Hakeem Jeffries Gives Speech Protesting House DOGE Cut Bill

The temper tantrum from the left over Republicans finally yanking taxpayer dollars from PBS and NPR reached a new level of absurdity this week, with House Minority Leader Hakeem Jeffries literally waving around an Elmo doll on the House floor. Yes, really.

In what can only be described as political theater for the terminally unserious, Jeffries tried to paint the GOP’s commonsense rescission package—targeting $9 billion in low-priority and unspent funds—as an attack on Sesame Street.

Forget the ballooning national debt or the countless failed federal programs, because apparently the real tragedy is… the plight of Elmo.

Jeffries breathlessly declared, “Today, we are on the floor… debating legislation that targets Elmo. And Big Bird. And Daniel Tiger.” If this sounds like parody, it isn’t. It’s the modern Democratic Party—defenders of bureaucratic bloat and children’s puppets with taxpayer subsidies.

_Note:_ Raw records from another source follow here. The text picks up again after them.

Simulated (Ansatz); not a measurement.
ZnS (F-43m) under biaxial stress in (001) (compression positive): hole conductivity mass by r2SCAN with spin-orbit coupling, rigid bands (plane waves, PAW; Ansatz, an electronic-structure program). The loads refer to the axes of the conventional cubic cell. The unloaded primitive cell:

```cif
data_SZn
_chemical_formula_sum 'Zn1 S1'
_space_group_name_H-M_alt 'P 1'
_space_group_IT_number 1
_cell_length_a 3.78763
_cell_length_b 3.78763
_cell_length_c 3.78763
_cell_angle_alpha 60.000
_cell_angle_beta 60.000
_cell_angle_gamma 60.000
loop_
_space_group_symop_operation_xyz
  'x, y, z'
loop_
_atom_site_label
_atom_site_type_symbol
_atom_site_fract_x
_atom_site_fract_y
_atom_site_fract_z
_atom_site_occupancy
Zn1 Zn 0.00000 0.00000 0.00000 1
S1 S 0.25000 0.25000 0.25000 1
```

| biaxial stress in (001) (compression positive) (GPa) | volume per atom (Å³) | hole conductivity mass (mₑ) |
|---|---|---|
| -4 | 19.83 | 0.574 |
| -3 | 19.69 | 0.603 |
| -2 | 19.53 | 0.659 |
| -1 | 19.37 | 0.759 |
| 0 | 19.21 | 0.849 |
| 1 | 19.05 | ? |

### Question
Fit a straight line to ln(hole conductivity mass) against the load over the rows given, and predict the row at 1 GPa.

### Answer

What Democrats won’t admit is that public broadcasting doesn’t need your tax dollars. For years, we’ve been told that federal funding is just a “tiny fraction” of PBS and NPR’s budgets. So if that’s true, why the hysteria? If it’s such a small amount, surely a few Hollywood elites or woke billionaires can pony up and keep the puppets talking.

Meanwhile, Republicans are finally doing what voters sent them to Washington to do—cut waste, rein in spending, and stop funding leftist propaganda masquerading as children’s television and news. The Corporation for Public Broadcasting has long funneled taxpayer money into ideological programming, from biased NPR broadcasts to “progressive” messaging on kids’ shows.

Rep. Lisa McClain (R-MI) nailed it when she responded, “I never realized Elmo was more important to my colleagues on the other side of the aisle than the American people.” Spot on.

Even House Majority Leader Steve Scalise pushed back with cold, hard truth: Sesame Street isn’t going anywhere. “The Cookie Monster was actually doing an advertisement for Netflix,” Scalise pointed out. “It’s not going away. It’s doing just fine. Very lucrative.”

So let’s cut the melodrama. If Democrats want to start a GoFundMe to save Elmo, they’re welcome to it. But American taxpayers shouldn’t be forced to bankroll public television networks that cater to coastal elites and push progressive narratives.